Dover Mall expansion idles

DOVER — In 2017, extensive legislative groundwork was laid to significantly grow the almost 40-year-old Dover Mall.

The owners, Simon Property Group along with Western Development Corp., showcased blueprints that would add about 54,700 square feet for new stores to the current mall and build a “power center” to the east with 22 buildings covering more than 550,000 square feet.

The hitch that would make the expansion possible was a proposed Del. 1 toll road entrance on the east side of the mall that would cost an estimated $31 million to build.

A new road would allow for direct access to the expanded mall complex from the state’s arterial highway.

In the developers’ vision, the Dover Mall would start to resemble the Christiana Mall, which boasts 175 stores plus several outlying retail centers.
John Paradee, a Dover lawyer representing the firms, helped steer seven different pieces of legislation supporting the project in 2017.

“The Dover Mall is in jeopardy as it currently exists,” he said at the time.
Mr. Paradee claimed the construction of the access road would greatly enhance the mall’s profile, which would ultimately bring more companies and shoppers.

“We’re already talking to people who have told us, ‘if you build it, we will come,’” he said at the time.

Originally, the Department of Transportation was not scheduled to begin work on the road for years. So, supporters proposed a public-private partnership under which the access road would be built with money from newly constructed tolls and then turn it over to the state.

Expansion of the mall property was considered separate from the road. It was to be paid for by the mall owners.
Legislation paving the way for the project passed with relatively little objection in the legislature. By the end of 2017, the backers of the project said they were working to get bonds and draw up the details of the public-private partnership.

However, talk about the ambitious project has tapered off.
“There has been no action and no discussion for months now on that project,” said Dover planning director Dave Hugg. “It was kind of hot and heavy about a year ago, but now I can’t even remember the last time we talked to anyone about the power center or the notion of an access road.

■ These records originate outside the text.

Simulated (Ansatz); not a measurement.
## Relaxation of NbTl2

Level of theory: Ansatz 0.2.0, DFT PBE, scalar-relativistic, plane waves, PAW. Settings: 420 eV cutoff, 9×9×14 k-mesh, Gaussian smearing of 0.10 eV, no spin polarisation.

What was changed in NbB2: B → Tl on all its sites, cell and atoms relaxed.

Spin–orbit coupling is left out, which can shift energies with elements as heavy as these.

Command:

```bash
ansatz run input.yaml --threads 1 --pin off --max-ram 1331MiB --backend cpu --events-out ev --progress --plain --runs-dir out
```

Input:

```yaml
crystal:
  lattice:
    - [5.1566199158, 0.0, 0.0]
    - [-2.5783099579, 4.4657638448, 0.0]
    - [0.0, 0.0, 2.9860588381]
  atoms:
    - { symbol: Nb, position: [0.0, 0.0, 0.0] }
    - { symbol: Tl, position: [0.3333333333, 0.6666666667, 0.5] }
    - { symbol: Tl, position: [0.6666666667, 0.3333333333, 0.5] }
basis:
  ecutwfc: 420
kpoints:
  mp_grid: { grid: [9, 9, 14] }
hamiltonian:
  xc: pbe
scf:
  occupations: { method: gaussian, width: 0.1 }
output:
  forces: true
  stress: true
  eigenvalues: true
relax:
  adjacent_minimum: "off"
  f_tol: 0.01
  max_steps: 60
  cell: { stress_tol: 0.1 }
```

“It got quiet all of a sudden and I don’t know what the status is. There’s no active plans on file and we’ve had no meetings on it. Initially they showed us sort of a concept plan that showed how the road system might look and where the new buildings might go, but it was just preliminary.”

Both the mall’s local manager and Simon Property Group could not be reached for comment despite multiple attempts.

Mr. Paradee did not return a request for comment.
Sen. Trey Paradee, John’s brother and the senator representing the mall’s district, said he didn’t know where the project stood and hasn’t heard anything about it in at least a year.

Rep. William Carson, a Smyrna Democrat who was the main sponsor of the mall bills and the house representative for the legislative district that includes the mall, also had no updates.
For DelDOT’s part, the project is still included in its FY2021-FY2026 Capital Transportation Program.

“Our current projected schedule shows preliminary engineering beginning in FY21, followed by right-of-way acquisition beginning in FY24 and construction beginning in FY25,” said DelDOT spokesman Charles “C.R.” McLeod. “Which means 2024 is the soonest that the construction would begin per the program schedule.”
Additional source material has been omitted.